Director: Len Wiseman
Starring: Colin Farrell, Kate Beckinsale, Jessica Biel, Bryan Cranston, Bill Nighy
Total Recall is a remake of the Paul Verhoeven and Arnold Schwarzenegger cult classic from 1990, which begs the question, why? Why did this film need to be remade? Director Len Wiseman, best known for the Underworld series, doesn’t take the story anywhere new, but he does lose the satire, the existential questions and sense of fun which made Verhoeven’s film work.
Total Recall takes us to a futuristic dystopia, where disenchanted factory worker Douglas Quaid decides to visit a Rekall centre, a company that implants clients with fake memories of the life they would like to have led. He chooses the life of a secret agent but as the procedure commences the technicians discover that he has had his memory erased and was previously, in fact, a secret agent. Quaid then finds himself on the run from those who had previously engineered his disappearance.
Colin Farrell takes on the role that Schwarzenegger made his own 22 years ago. Farrell is obviously a better actor than Schwarzenegger and does a passable job of getting you to empathise with his character’s confusion, but whether that is enough to make you accept him in Arnie’s place is uncertain. Arnie’s ownership of a role rarely has anything to do with his acting skill. What Farrell’s presence does do is demonstrate how, twenty years on, audiences demand a different style of action hero, with him being a far cry from the 1980s beefcakes like Schwarzenegger, Stallone and Van Damme.

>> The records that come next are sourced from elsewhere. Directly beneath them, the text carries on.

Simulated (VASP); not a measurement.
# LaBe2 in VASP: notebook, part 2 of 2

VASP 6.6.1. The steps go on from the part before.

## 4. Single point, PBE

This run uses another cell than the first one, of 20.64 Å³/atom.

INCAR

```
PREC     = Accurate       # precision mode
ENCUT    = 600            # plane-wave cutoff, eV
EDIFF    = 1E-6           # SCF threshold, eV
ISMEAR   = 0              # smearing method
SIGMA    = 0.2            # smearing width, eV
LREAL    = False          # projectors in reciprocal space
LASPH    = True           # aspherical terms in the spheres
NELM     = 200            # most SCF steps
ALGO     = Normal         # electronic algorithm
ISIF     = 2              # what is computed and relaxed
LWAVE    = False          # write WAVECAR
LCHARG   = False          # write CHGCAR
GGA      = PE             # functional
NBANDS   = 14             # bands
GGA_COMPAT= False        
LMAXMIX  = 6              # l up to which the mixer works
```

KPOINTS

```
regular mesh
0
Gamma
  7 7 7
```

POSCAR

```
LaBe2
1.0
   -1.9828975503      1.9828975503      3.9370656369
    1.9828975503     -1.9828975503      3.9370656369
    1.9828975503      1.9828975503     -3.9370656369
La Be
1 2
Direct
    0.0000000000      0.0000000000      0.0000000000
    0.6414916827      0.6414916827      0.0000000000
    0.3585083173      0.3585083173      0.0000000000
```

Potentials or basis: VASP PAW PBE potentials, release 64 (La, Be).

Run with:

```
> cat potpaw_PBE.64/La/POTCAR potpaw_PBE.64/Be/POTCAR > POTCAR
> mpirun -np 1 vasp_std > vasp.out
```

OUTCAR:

Wiseman’s film is very visual effects heavy and while these effects are sound they are nothing we haven’t seen before. The look of the film is clearly based on Ridley Scott’s neo-noir masterpiece Blade Runner. If only it could have managed just a fraction of Blade Runner’s nuance.
Drawing on the Philip K. Dick short story “We Can Remember It For You Wholesale” (Dick also wrote “Do Androids Dream of Electric Sheep” which was the basis for Blade Runner), the intrigue of Total Recall is supposed to come from an uncertainty as to whether what we are watching is real life or whether Doug is simply experiencing his Rekall fantasy. Unfortunately this existential element is almost completely lost in this remake, with the film never quite doing enough to genuinely make you wonder about the reality of what is being experienced. What you are left with is a largely unengaging film which feels like one extended, two-hour chase sequence.